Most agree Iraq has the potential to increase its oil production from 2.5 mbpd to 5.0 mbpd over the next 5-10 years. Iraq leaders have said they want to increase production to 10-12 mbpd by 2017. That is completely unreasonable even if Iraq were not a war zone. Just the political red tape alone would keep it from happening even if equipment and supplies were unlimited.

Iran is expected to increase production by 200,000 bpd in 2011 but constant challenges exist. Infrastructure is unreliable, skilled personnel are afraid to work in Iraq and existing wells are apparently in worse shape than previously expected.

The oil is there in plenty of quantity and easy to produce but just getting it out of the ground is only the first step in a long line of problems. If they could actually repair the pipelines and pumping stations, get all the equipment they need and had a peaceful environment in which to work, most doubt the production would arrive in the next few years.

Meghan Sullivan, professor of International Affairs from Harvard University said "Should Iraq meet its ambitions to bring nearly 10 million more barrels of oil online by 2017, it would constitute the largest ever capacity increase in the history of the oil industry." Basically unless peace breaks out immediately the new production, in any meaningful quantity, is not going to happen.

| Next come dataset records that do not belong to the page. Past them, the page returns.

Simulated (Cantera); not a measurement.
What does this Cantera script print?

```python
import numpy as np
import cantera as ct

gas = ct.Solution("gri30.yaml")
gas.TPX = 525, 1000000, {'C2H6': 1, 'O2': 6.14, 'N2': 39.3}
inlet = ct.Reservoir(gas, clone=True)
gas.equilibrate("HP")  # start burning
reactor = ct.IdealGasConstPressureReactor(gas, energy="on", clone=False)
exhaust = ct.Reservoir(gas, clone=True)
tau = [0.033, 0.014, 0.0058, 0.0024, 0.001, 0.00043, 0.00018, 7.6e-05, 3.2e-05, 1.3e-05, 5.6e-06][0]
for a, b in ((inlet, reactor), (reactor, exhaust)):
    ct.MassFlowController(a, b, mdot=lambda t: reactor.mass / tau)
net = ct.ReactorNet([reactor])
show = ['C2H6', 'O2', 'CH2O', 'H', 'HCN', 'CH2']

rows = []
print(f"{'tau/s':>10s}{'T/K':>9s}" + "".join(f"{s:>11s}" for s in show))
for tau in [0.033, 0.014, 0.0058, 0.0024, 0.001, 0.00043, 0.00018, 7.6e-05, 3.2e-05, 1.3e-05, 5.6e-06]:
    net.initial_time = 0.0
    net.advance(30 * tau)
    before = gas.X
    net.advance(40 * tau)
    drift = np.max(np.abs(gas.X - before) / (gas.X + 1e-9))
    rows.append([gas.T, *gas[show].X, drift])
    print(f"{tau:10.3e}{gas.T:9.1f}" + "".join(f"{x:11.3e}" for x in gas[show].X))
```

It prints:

Once Iraq production moves over 3.0 mbpd OPEC is going to immediately begin pressing for the resumption of a quota on Iraq. They don't currently have a quota because of the war and the need to pump as much as they can to rebuild the country. If Iraq suddenly begins to increase output OPEC will attempt to control it in order to maintain prices at or above the current level.

If Iraq could reach their goal of 10-12 mbpd they would exceed the current output of Saudi Arabia. Saudi has spent $14 billion since 2005 to increase oil production to 12 mbpd. Despite spending the money Saudi has never produced that much oil and appears to be having trouble producing 10 mbpd in the current environment. Saudi would not like to see Iraq suddenly drive prices down with an equal amount of production.

Saudi does not have as much money to spend on exploration as they had in the past despite the higher prices for oil. In order to quiet civil unrest the Saudi King promised to spend $67 billion in March for housing, job creation and the military. This was in addition to $36 billion paid out to citizens in February to calm the crowds. Taking $103 billion out of the Saudi coffers means they need oil prices to hold over $100. Actually $95 is assumed to be their budget breakeven today.

The failure of Saudi Arabia to produce "in any quantity and any quality" as promised after the Libyan war started has dented Saudi's image and called into question if they even have any additional excess capacity. We know they don't have any excess light sweet crude but they have some heavy sour crude. Unfortunately nobody wants that flavor.

With the violence increasing in Iraq and new reports of long term damage coming out of Libya they should not have to worry about prices in the near future. Libyan production has declined from 1.6 mbpd to 100,000 bpd. Domestic consumption before the war was 270,000 bpd. The lack of fuel in Libya is becoming a serious problem for rebels and government forces alike.

The IEA claims Libyan production will not return until 2015 at the earliest although some production will be able to resume immediately after the crisis ends. Barclay's put out a note last week agreeing with the 2015 assessment.

The problems are twofold. If Qaddafi leaves or is killed the country will be left with no government. At least bad government is still government and they can get things done like rebuilding oil facilities. Once that government collapses there is nothing to take its place. The rebels have no experience running a country, especially one that has been bombed back into the 1800s.

Secondly they have no money and no experience at rebuilding oil fields, refineries and oil facilities. It will take years to decide what parts they need, who will do the rebuilding and how it will be paid.

If Iraq could get its problems solved and begin pumping more oil it would not likely alter the price picture until the Libyan oil began to come back online. Since both Iraq and Libya are works in progress I seriously doubt there will be any sudden increase in production in the near future.